In a meeting with Belarusian President Alexander Lukashenko last week, Russian President Vladimir Putin announced he would supply the country with Iskander missiles.
Hundreds of Ukrainian soldiers and civilians had been hiding in a chemical plant in the eastern city of Sievierodonetsk until Russian forces were able to force their surrender. Notably, they did not destroy the plant with the soldiers inside, but resources were used to take the helpless Ukrainian forces as prisoners.
The city was a major strong point for Ukraine in the eastern part of the country. Russian forces are now expected to focus on the city of Lysychansk, the last remaining strategic city in the east. If Putin’s army can defeat the remaining forces there, they will have complete control over the Donbas region.
Some of the missiles used in the region were fired from long-range TU-22 bombers that have been operating from Belarus. Putin and Lukashenko are longtime allies. The Russian president has promised to deploy the versatile Iskander missiles in Belarus, which can carry both conventional and nuclear weapons.
Although its troops have yet to cross the border, Belarus is playing an integral role for Putin during the invasion. It had served as a staging ground before the conflict began, and Lukashenko has also assisted in facilitating peace talks. The Western powers have levied sanctions on Belarus and excluded the country from the SWIFT global financial messaging system. With nothing to lose, expect Lukashenko to continue his support for the Russian effort.
This weekend, Russia also staged multiple missile attacks across the country, including the capital city of Kyiv. One of the strikes was in the city of Lviv, which is only 19 miles from the border of Poland, a NATO nation. Observers believe these attacks are an attempt to put pressure on Ukraine before the G7 Summit that is happening this week.

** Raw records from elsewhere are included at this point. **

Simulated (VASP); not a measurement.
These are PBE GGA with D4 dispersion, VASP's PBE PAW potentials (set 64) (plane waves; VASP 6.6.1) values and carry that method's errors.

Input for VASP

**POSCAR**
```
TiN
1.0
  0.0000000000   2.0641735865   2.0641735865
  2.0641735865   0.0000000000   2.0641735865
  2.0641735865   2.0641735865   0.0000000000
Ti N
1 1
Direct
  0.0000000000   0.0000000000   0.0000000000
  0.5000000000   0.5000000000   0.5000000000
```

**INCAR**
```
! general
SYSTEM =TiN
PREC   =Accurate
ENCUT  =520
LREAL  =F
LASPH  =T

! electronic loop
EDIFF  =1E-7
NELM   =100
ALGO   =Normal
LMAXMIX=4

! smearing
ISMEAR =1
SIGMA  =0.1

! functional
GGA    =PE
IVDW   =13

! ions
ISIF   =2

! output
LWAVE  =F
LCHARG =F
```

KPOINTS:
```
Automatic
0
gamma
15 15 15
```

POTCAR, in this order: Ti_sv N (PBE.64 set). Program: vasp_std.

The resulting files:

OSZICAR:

For most of the war, the western press has been extolling the strength of Ukraine’s military while downplaying Russian successes. As Putin continues to pile up victories and grind down opposing forces, the reality on the ground is becoming clearer.
A Russian victory is almost certain. The only thing that remains is how it will look and what it means for the rest of the world — and how the media will walk back their coverage.